Discovering Spotify – new thematic issue in the journal Culture Unbound

The thematic issue for the journal Culture Unbound which we have worked on for quite some time in our research project is now published: Discovering Spotify. I have written one longer article on Spotify Radio, as well as an introductory editorial with Rasmus Fleischer. It starts like this:

With a user base now officially reaching more than 100 million, which includes 60 million paying subscribers, the music streaming platform Spotify is today widely recognized as the solution to problems caused by recent decades of digital disruption within the music and media industries. Spotify resembles Netflix, YouTube, and Apple Music as an epitome of streaming’s digital Zeitgeist that is shaping our future. Industry interviews, trade papers, academic books, and the daily press reiterate numerous versions of this “technological solutionism” (Morozov 2013) in almost as many variations.

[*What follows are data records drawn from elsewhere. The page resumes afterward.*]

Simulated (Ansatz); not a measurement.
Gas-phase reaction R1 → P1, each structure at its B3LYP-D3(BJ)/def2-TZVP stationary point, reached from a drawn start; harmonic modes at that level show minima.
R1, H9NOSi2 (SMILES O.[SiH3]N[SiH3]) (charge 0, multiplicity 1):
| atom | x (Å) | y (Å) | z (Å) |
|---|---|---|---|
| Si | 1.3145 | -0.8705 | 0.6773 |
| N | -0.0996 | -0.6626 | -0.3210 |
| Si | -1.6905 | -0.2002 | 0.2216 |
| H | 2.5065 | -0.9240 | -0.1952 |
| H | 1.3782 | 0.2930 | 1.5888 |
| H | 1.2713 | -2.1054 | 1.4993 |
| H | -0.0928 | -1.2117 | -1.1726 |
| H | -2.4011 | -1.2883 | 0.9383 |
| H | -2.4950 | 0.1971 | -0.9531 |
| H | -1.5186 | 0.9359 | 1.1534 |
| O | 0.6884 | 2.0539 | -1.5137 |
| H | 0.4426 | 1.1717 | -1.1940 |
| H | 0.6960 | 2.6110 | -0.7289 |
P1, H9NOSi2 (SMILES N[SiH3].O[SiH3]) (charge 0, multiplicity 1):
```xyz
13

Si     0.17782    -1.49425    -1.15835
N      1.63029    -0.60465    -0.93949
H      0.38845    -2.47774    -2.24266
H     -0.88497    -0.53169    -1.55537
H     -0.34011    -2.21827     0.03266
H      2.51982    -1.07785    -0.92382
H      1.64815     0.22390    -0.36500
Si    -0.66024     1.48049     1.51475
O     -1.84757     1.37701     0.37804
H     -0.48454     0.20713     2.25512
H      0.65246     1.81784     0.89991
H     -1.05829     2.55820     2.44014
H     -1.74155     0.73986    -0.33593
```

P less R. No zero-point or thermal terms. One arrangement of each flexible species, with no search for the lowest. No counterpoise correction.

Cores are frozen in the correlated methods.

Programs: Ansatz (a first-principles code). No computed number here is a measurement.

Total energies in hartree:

This thematic section of Culture Unbound is broadly concerned with the music service Spotify, and novel ways to situate and do academic research around streaming media. Approached through various forms of digital methods, Spotify serves as the object of study. The four articles presented here—three full length research articles and a shorter reflection—emanates from the cross-disciplinary research project “Streaming Heritage: Following Files in Digital Music Distribution”. It was initially conceived at the National Library of Sweden (hence the heritage connection), but the project has predominantly been located at the Umeå University’s digital humanities hub, Humlab, where the research group has continuously worked with the lab’s programmers. The project involves four researchers and one PhD student and is funded by the Swedish Research Council between 2014 and 2018.